Example embodiments will now be described more fully with reference to the accompanying drawings. In general, the subject disclosure is directed to an extrusion system for extruding components. However, the example embodiments are only provided so that this disclosure will be thorough, and will fully convey the scope to those who are skilled in the art. Numerous specific details are set forth such as examples of specific components, devices, and methods, to provide a thorough understanding of embodiments of the present disclosure. It will be apparent to those skilled in the art that specific details need not be employed, that example embodiments may be embodied in many different forms and that neither should be construed to limit the scope of the disclosure. In some example embodiments, well-known processes, well-known device structures, and well-known technologies are not described in detail.

Referring to the figures, wherein like numerals indicate corresponding parts throughout the views, embodiments of an extrusion system 10 are generally shown. The system is generally configured to reduce a time increment associated a with a billet (i.e., feedstock materials) exchange process and to reduce an amount of scrap produced during the extrusion process. It should be appreciated that the billets discussed herein may be comprised of metals or other materials.

More particularly, with initial reference to FIG. 1A, the extrusion system 10 includes a die assembly 12 and feedstock assembly 14. The feedstock assembly 14 includes a primary container 16 and one or more supplementary containers 18, 20. Each of the containers 16, 28, 20 defines a channel 22 for holding, and in some cases, for rotating a billet 24 to be extruded. The containers 16, 18, 20 may each include teeth (not shown) or other structures for holding the billets 24 for co-rotation with the container 16, 18, 20. As shown in FIG. 1A, the container 24 may be divided into an inner component 25a and an outer component 25b, with the inner component 25a being rotatable within the outer component 25b, with the outer component 25b positioned rotationally stationary. Moreover, the billets 24 may include ends with surface topographies 27 (schematically shown in FIG. 1E) that permit rotationally joining with other billets 24 to be extruded to facilitate co-rotation and continuous feeding. The channels 22 are generally cylindrical shaped and are configured to be bounded on one end by a ram 26 and another end by the die assembly 12. During operation, the ram 26 moves along a center axis A and pushes the billet 24 into the die assembly 12 to extrude the billet 24 into desired shapes established by the openings 29. According to the example embodiment, the ram 26 is hydraulically actuated, but various types of actuation systems may be employed. The die assembly 12 may include a shearing surface that shears and heats the material to be extruded as well as at least one aperture for permitting the material to flow therethrough and into the extrusion openings 29. It should be appreciated that the shearing surface may be rotatable relative to the portion of the die assembly 12 with the extrusion openings 29. A control system 28 may dictate operation of the extrusion system 10 in all embodiments. The control system 28 may include one or more motors, controllers, and processors that are configured to move the components, and perform the methods described herein.

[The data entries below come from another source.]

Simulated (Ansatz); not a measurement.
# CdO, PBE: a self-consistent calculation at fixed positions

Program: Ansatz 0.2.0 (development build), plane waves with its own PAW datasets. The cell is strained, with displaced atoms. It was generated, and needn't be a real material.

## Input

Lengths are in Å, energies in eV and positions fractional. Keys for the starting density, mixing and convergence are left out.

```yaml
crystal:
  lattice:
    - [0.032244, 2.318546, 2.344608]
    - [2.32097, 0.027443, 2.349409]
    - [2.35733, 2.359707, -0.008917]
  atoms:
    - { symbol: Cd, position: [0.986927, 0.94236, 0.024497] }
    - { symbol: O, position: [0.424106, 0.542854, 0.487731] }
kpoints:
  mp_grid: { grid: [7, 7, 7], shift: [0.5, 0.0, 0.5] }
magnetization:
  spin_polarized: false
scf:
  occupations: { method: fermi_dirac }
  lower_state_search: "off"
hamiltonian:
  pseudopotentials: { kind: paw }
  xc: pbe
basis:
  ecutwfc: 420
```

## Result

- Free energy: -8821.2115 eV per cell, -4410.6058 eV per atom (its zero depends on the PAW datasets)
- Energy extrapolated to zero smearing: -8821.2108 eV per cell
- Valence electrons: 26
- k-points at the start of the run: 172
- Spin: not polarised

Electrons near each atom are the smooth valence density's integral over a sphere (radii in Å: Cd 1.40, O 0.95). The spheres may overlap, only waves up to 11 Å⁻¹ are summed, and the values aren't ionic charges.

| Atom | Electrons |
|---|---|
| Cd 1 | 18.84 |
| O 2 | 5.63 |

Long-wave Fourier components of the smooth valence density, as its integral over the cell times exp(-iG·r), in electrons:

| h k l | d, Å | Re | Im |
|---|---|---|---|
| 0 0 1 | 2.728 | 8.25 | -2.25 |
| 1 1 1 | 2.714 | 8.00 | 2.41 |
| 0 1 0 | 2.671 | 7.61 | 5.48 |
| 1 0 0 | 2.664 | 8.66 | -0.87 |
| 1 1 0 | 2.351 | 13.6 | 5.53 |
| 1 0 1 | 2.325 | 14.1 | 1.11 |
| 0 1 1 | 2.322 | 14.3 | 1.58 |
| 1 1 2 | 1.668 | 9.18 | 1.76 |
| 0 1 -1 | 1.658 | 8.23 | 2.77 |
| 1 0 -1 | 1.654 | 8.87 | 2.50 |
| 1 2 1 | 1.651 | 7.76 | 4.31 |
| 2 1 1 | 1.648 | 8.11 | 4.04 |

As discussed above, the billets 24 may be rotatable relative to the die assembly 12, but alternatively parts of the die assembly 12 may be rotatable relative to the billets 24 to provide the same effect.

The first embodiment of the extrusion system 10 shown in FIGS. 1A-lE illustrates a capability of quickly exchanging supplementary containers 18, 20 containing supplementary billets 24 while minimizing an interruption to the extrusion process and minimizing a temperature loss associated with container 16, 18, 20 exchanges. This embodiment also utilizes low federate start-up to increase die temperatures to minimize an amount of startup scrap produced after the billet 24 is exchanged.

More particularly, the extrusion system 10 includes two or more supplementary containers 18, 20 that are configured to be moved with a shuttle (schematically shown as 30 in FIG. 1A) into and out of axial alignment with the primary container 16. During this process, the primary container 16 is exposed to elevated temperatures, whereas the supplementary containers 18, 20 start at room temperature.

In more detail, in a first step shown in FIG. 1A, a first supplementary container 18 is axially aligned and in engagement with the primary container 16. At the point of the process shown in FIG. 1A, a first billet 24 that was originally located in the primary container 16 has already been extruded through the die assembly 12, thus leaving a supplemental billet 24 in a channel 22 of the primary container 16. As shown, the ram 26 is configured to axially move the billet 24 into contact with the die assembly 12 for extruding the billet 24 (as shown in FIG. 1A). At a point in which the billet 24 has reached a point of extrusion in which the system needs to be replenished with additional materials, as illustrated in a second step shown in FIG. 1B, the ram 26 is moved axially outside of the channels 22 of the primary and first supplementary containers 16, 18 in order to provide space for a second supplementary container 20. Accordingly, at this time, the extrusion process temporarily stops. In a third step shown in FIG. 1C, the first supplementary container 18 is shuttled out of alignment with the primary container 16 (e.g., with shuttle 30), and in a fourth step shown in FIG. 1D, a second supplementary container 20, which contains a supplementary billet 24, is shuttled toward axial alignment with the primary container 16 (e.g., with a shuttle 30) to a point where the billet 24 in axial alignment and axial engagement with the primary container 16. At this point, the ram 26 is configured to apply an axial force on the newly introduced billet 24 such that both billets 24 are driven toward the die assembly 12. This cycle may be repeated any number of times as materials are needed.

FIGS. 2A-2E present a second embodiment of the system 10 which is similar to the first embodiment, but at any given time includes only a single primary container 16 which is swapped with other primary containers 16 (e.g., with shuttle 30) when an additional billet 24 is required. In other words, this embodiment is distinguishable from the first embodiment in that only employs a single container 16, 18, 20 at any given time.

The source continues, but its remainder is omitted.